I’d been training really hard lately, but I hadn’t raced any big races for awhile, so I wasn’t sure how I would do. My goal before the race was to stay with Marcus Smith, who had podiumed twice at Nationals last summer and who I had only beaten once before (by one second in the time trial at Nationals). Brentley and I dropped him on the first climb and at the end of the race I had beaten him by more than 5 minutes. I felt terrific about my race.

It was a great day for Team Swift all around. Ryan got 5th in the 15-16 race and Tyler won the 17-18s! And if they had separated the 13-14s, Brentley would have gotten second and I would have gotten third.
Josef Nygaard
Team Swift
Age 12

Friday, April 6, 2007

More on CM Ride

One rider's account of the incident:

This was towards the end of the ride (after splitting off and dissipating). We had about 30 people by the time we were leaving Japantown when I heard a noise, which I could even hear over the music, and I turned my head to see a minivan on my left just having run over a bike and saw the rider on the ground. Riders nearby yelled at the driver to stop and the minivan just sped away. Many people in the ride chased after the van and surrounded it after catching up with it at the red light. The driver had her hand pressed on the horn the entire time. The cops got there pretty much right away as they were following right behind us. I rode away with the rest of the ride but some people stayed behind to deal with the cops. I didn't see the rear window get smashed but I can say that I only saw the couple sitting in the front of the minivan as the rest of the windows were heavily tinted and we could not see that there was anyone else in the vehicle.

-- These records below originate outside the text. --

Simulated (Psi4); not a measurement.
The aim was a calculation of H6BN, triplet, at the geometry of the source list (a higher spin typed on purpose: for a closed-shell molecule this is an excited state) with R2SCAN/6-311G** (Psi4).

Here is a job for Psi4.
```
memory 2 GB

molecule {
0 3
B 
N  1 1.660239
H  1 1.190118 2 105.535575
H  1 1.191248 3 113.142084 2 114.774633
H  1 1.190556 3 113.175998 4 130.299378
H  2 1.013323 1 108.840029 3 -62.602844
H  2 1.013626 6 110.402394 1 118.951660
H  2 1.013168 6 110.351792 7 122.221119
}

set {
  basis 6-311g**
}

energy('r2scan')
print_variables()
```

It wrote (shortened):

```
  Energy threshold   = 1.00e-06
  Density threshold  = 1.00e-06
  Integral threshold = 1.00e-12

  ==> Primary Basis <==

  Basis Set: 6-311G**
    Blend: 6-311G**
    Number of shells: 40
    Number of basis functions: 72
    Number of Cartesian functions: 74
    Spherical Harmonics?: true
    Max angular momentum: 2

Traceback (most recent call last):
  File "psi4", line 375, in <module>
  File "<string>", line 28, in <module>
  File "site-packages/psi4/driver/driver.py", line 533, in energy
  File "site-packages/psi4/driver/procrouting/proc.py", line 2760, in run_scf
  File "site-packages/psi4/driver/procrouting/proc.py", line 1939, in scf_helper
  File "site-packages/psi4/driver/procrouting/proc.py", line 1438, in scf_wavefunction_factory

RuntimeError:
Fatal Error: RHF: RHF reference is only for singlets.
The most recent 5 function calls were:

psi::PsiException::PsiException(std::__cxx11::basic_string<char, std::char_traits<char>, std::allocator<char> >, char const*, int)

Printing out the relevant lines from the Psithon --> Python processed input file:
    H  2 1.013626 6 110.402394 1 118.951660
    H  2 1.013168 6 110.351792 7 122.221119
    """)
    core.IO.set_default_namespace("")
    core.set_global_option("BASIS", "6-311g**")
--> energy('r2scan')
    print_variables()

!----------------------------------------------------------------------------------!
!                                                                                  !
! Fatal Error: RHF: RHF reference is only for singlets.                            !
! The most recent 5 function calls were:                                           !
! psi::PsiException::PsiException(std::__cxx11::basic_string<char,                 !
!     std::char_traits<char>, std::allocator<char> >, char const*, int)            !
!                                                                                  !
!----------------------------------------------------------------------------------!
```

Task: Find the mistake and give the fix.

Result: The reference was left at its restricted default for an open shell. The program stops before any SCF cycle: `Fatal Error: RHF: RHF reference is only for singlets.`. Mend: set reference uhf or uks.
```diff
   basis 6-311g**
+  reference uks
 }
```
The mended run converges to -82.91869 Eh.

The driver's response to the idea that she had hit a rider was "that's ridiculous."

Thursday, April 5, 2007

Cars Rule the World

If there was ever any doubt that cars and their drivers rule the world, the front page article in the Chronicle about the woman whose rear car window was broken and whose daughters were “terrorized” by Critical Mass cyclists confirms it. How about kids who are actually hit by cars while riding their bikes? Unfortunately, you’ll never see any reports about this, though it happens all the time. If the Chronicle were to run a story every time a cyclist was “attacked” or “terrorized,” it would have to become a daily column.

I don’t think Critical Mass’s approach--creating as much of a nuisance with bicycles once a month as cars create every day--is an effective way of promoting bicycle rights (those “terrorized” girls are certainly unlikely to become bike activists), but it has been relatively harmless. Complaints that Critical Mass riders break the law by rolling through red lights and stop signs seems odd in a city where double parking (illegal in the state of California) is a way of life.

What’s amazing is that in Matier and Ross’s original report there is obviously no concern that the woman may have actually hit one of the cyclists. Clearly this is so common it’s not worth their concern. And the fact that the cyclist rode off without confronting the woman is not evidence that it didn’t happen. He’s probably just had the usual cyclist’s experience with reporting collisions with automobiles, bike vandalism, or stolen bikes to the police.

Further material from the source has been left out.